NEW YORK––Mayor Bill de Blasio announced the appointment of Ayirini Fonseca-Sabune as the City’s first-ever Chief Democracy Officer. In her new role, Fonseca-Sabune will continue to develop and expand the Mayor’s DemocracyNYC agenda which aims to strengthen democracy locally and nationally by engaging more people in civic life.

“Our democracy works best when everyone gets involved, when all voices are heard and when government provides its people with the resources and information necessary to do these things effectively,” said Mayor Bill de Blasio. “That’s why I’m excited to bring Ayirini Fonseca-Sabune on board as our first-ever Chief Democracy Officer. Ayirini and her experience helping communities of all backgrounds will be key in developing plans to get more people from across all demographics involved in our democracy locally and nationally. I look forward to working with her to expand DemocracyNYC.”

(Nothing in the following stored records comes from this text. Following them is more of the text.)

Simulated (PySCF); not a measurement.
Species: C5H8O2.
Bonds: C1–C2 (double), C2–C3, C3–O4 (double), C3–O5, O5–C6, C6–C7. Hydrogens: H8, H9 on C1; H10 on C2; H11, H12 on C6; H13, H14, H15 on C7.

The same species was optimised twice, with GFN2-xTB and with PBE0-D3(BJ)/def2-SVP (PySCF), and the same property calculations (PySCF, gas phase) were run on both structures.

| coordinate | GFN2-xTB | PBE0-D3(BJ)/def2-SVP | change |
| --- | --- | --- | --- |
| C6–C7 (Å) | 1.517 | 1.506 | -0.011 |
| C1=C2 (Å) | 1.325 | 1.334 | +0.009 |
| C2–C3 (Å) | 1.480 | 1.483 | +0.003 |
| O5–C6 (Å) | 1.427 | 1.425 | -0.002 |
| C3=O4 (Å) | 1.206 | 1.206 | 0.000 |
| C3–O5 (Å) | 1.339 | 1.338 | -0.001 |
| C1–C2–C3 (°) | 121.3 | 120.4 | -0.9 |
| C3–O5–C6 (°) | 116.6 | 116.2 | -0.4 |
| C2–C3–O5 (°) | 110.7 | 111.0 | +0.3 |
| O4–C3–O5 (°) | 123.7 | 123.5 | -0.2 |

"Without a strong democracy, there is no strong America," said Deputy Mayor for Strategic Policy Initiatives Phil Thompson. "In New York City, we want to build the strongest democracy in the country by making sure every New Yorker has a voice and knows how to be civically engaged. Strong democracy and civic engagement mean better schools, more engaged young people, active and improving communities and a more equitable city. That's what we are building in NYC."

"I’m thrilled to be joining DemocracyNYC as New York City's first Chief Democracy Officer – giving a voice to every New Yorker is essential to the health of our city and our democracy. I look forward to partnering with New Yorkers from all walks of life to democratize our city and engage residents in voter registration, participation and more opportunities for engagement throughout our shared civic life,” said Ayirini Fonseca-Sabune, Chief Democracy Officer.

Ayirini Fonseca-Sabune is an accomplished civil and human rights lawyer who most recently worked at the Community Development Project of the Urban Justice Center. During her time there, Fonseca-Sabune represented low-income tenants facing harassment by their landlords.

In her new role, Fonseca-Sabune will be responsible for amplifying the voice of every New Yorker by engaging people from across all demographics in our democracy. This includes developing robust voter registration drives, expanding civics lesson plans for teachers in New York City school through Civics for All, and engaging local and national partners to develop new ways to engage people civically at all levels of government – from community boards to the City Council, to our state legislature and federal government.

Ayirini Fonseca-Sabune has shown a life-long commitment to social and racial justice as an attorney, a teacher and an advocate for low-income communities of color. She has received numerous fellowships to fund her innovative work and study, including the Skadden Fellowship and the Marvin J. Karpatkin Fellowship. Fonseca-Sabune was previously a law clerk for the Honorable Harold Baer, Jr., in the Southern District of New York, and the Honorable Joseph A. Greenaway, Jr. of the Third Circuit.

As a teacher, Fonseca-Sabune partnered with community organizers in Brooklyn to develop curriculum for a first-in-kind, year-long social justice seminar for high school seniors at the Bushwick School for Social Justice. She also volunteered as a teacher at Rikers Island, where she taught GED and writing courses to incarcerated women and investigated police misconduct with the Civilian Complaint Review Board. Internationally, Fonseca-Sabune worked with Partners in Health in Rwanda to roll out a community health worker training program. She also worked as a secondary school teacher in Uganda.

Fonseca-Sabune is a cum laude graduate of Harvard Law School and she received her Masters in Teaching from the Fordham Graduate School of Education. Ayirini Fonseca-Sabune was born in New York and grew up in Newark, New Jersey. She is the daughter of immigrants from Uganda and Guyana.